You see, I'm a pretty busy lady. We live on an acreage, I bake almost daily, there is constant work to be done around the house, and I have five children. Yup, you read that right, five kids.
My children are growing up. They're helpful, contributing family members now. I suppose what I mean by helpful is that they do clean their own laundry - when they're down to their last pair of jeans. They can wash the dishes - if there are no bowls left for ice-cream. They even know how to cook their own meals - if I'm serving that eye rolling, stomach turning, tuna casserole again. Yah, I guess you can say they're pretty helpful.
But they haven't always been so independent. Life was busy when they were younger - wait a minute, it's still busy! Who am I kidding. The point I'm getting at here is this; I am intentional - I MAKE time for my art. And today I want to share a few tips on how to make this possible in your own life.
My studio is a separate place from the busy-ness of life.
Not everyone can do this, I know. I am at a stage where I have a separate cabin from the house as my studio. But I haven't always had a studio that I can leave the house, walk into, and simply close the door behind me.
I have tried over the years to find a quiet corner where I could set up my table and supplies. A spot that was not the kitchen table and I could walk away leaving my work behind without feeling like I needed to move it, or clean it up. This would also allow me to walk up to a work in progress, look at it, think about it, and carry on with whatever it was I was doing.
Having your own space is very important to the creative process.
I plan a 'set time' for creating in my day.
Everyone's day is different, and I'm finding as my children are getting older, the look of an average day is changing for me. Right now my schedule allows me to do any computer/administrative work for my art in the early mornings. My studio time is after lunch until the kids come home from school. I try to keep this schedule as regular as possible. Even if it means I am leaving a couple loads of laundry for later - or worse... tomorrow. It means I don't make or take phone calls in the afternoon, and it is a part of the routine I've had since my children were babes. Their nap time was my art time. The difference now is my art time-slot is just getting bigger, and I'm getting more accomplished.
Force yourself to create whether you are in the 'mood' or not.
You know that feeling. You you should paint, or create, but you're just not in the mood. You feel like you don't have it in you and it's so easy to busy yourself with something else. Usually something less creative, and more practical. But the truth is, the more you ignore creating, the more likely it can become a pattern.

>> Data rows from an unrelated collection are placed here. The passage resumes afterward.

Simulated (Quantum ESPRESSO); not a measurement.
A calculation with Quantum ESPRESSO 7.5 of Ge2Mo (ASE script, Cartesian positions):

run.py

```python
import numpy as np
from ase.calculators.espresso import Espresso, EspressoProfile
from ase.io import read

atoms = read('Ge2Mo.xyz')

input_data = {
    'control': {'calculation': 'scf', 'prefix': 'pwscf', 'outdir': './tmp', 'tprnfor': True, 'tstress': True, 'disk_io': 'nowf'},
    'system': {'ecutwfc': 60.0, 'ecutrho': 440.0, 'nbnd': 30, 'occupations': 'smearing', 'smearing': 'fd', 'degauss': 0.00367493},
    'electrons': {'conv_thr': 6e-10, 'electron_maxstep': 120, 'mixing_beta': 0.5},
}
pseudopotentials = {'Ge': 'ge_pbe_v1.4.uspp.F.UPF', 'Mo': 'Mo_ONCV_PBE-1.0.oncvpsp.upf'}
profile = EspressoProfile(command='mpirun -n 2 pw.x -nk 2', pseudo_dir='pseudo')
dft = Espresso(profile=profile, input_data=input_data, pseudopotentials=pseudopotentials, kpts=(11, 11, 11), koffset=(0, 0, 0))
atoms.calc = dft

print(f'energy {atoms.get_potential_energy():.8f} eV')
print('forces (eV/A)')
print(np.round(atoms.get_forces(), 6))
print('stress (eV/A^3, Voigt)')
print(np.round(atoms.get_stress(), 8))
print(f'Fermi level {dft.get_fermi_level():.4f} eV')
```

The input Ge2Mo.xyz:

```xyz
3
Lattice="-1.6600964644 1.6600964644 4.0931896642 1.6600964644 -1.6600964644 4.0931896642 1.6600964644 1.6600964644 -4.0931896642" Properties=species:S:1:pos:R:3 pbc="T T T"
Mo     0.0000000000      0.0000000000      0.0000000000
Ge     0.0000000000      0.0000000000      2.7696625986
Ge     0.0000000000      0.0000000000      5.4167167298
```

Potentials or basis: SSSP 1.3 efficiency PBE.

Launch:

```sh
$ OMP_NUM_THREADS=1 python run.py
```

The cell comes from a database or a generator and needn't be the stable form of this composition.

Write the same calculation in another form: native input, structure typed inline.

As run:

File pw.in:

To overcome this problem, I head to the studio anyways. It's a choice, a conscious decision. I pull out colours, and just play on paper. Even though I don't feel like it. I do know that eventually something will spark. An image in my creative space, a specific colour, or texture will eventually ignite some creativity, and before you know it.... I have an idea, or am ready to work on a painting. But it's also okay if that doesn't happen, and I choose to head back to the studio the following day to try again.
Believe that it's worth it.
You're worth it! A creative person is who you ARE. Creating is your gift to the world. To ignore it, and tell yourself that other tasks have more value may not be the truth. Too often I've listened to artists talk about this or that taking priority over creating. But months later they regret not spending time in the studio. Will you ever regret being a little behind on your laundry? Will you ever regret leaving a few weeds in the flower bed? Will you regret a dirty floor or disorganized closet?
Believe that the arts are worth your time and energy. I read this little quote and smiled the other day...
Without art the earth would just be 'eh' .
How are you nurturing your creativity today?